Addicks was a stranger to the state and its political class. Yes, he owned property here, but he was more on the order of a summer beach resident. Addicks spent most of his time elsewhere, especially in Boston. So when he announced after the 1888 election that he would allow himself to be elected to the Senate, the reaction was likely amusement.
“Why Addicks selected Delaware for his venture is a question to be answered,” remarked the New York Times in 1902. “It has been said that it was because he found the Delaware Assembly an easy one to ‘work’ when he wanted a charter for one of his companies.” That, plus the U.S. Senate was an elite club, and belonging would have been satisfying for its own sake. Addicks was a Republican, but seemed to have no political agenda. He never announced a platform.
In any case, his initial offer went nowhere. But Gas Addicks was not easily deterred, and he began the business of acquiring legislative support. Compared with other state legislatures, Delaware’s was a small body, with a combined total of only 52 senators and representatives. That meant fewer to buy.
By 1892, when Delaware’s other Senate seat came up, Addicks had assembled a faction that he called the “Union Republicans.” But Democrats carried that year’s election and maintained control of the Assembly. Again, Addicks went to work. Over the next two years, he put “at least $150,000” into the campaign, according to the Times, and Republicans took over the Assembly in 1894.
“He pointed out that Delaware might have remained forever Democratic without Addicks, and that he should be rewarded,” reported the Times. “To strengthen his argument, Addicks at once flooded the lobbies of the State House with his money.”

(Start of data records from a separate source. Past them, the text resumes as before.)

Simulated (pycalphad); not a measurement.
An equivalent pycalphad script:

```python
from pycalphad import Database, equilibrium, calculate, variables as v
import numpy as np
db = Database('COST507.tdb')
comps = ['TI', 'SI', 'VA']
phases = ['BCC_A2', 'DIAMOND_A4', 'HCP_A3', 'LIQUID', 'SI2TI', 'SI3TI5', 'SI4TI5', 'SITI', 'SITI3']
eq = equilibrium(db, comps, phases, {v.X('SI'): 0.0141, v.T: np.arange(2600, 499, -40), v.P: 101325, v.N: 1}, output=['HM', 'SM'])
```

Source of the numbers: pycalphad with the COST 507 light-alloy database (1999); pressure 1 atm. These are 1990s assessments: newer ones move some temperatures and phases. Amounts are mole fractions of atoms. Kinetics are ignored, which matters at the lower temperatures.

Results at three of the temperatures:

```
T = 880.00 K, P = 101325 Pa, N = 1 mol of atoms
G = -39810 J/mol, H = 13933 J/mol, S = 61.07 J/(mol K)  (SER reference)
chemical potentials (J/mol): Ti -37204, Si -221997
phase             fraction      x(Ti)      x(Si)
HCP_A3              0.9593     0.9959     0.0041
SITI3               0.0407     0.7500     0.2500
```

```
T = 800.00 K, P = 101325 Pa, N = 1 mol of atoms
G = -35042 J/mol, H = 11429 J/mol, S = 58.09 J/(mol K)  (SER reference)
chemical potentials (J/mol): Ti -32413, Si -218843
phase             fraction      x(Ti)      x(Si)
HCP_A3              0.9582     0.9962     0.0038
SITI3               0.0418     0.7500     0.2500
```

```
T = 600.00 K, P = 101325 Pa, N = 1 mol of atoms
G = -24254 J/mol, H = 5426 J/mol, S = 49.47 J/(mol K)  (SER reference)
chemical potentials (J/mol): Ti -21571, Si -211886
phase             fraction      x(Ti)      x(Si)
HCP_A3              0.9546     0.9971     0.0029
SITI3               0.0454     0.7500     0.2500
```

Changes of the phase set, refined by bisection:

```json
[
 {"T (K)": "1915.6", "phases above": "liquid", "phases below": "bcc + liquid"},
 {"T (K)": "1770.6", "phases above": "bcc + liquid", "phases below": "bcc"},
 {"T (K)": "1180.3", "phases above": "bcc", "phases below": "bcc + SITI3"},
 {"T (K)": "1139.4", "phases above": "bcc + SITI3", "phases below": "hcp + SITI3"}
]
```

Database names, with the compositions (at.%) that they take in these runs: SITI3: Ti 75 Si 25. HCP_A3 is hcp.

He soon had six of 19 Republican votes, and those six made it clear to their colleagues that they wouldn’t vote for anyone but Addicks. The other 13 were committed to Henry A. du Pont, a Civil War veteran, railroad executive and, well, a du Pont. Neither would withdraw, and the minority Democrats wouldn’t help either side. So the seat remained vacant. For 10 years.
There were many sub-chapters to the story. In 1898, Addicks “persuaded” three Democrats to vote for him, and they had to be escorted from the Capitol to safety by police. But none of the 13 du Pont Republicans ever budged. In 1902, Addicks switched strategies, buying actual voters rather than legislators. Some pocketed as much as $30 each, reported Outlook news magazine, quoting a Sussex County resident observing that all the Addicks money had been “a great help to the farmers.”
Addicks failed and failed again. Failure didn’t seem to bother him. He didn’t withdraw until after the 1904 election, when a decline in copper stocks ruined him financially. Du Pont took his seat in the Senate in 1905.
Wasn’t all this seen as scandalous? Not so much. “I’m a Democrat myself,” said the Sussex resident, “but when a man spends his money like he does, I’m damned if I don’t think he’s entitled to it.”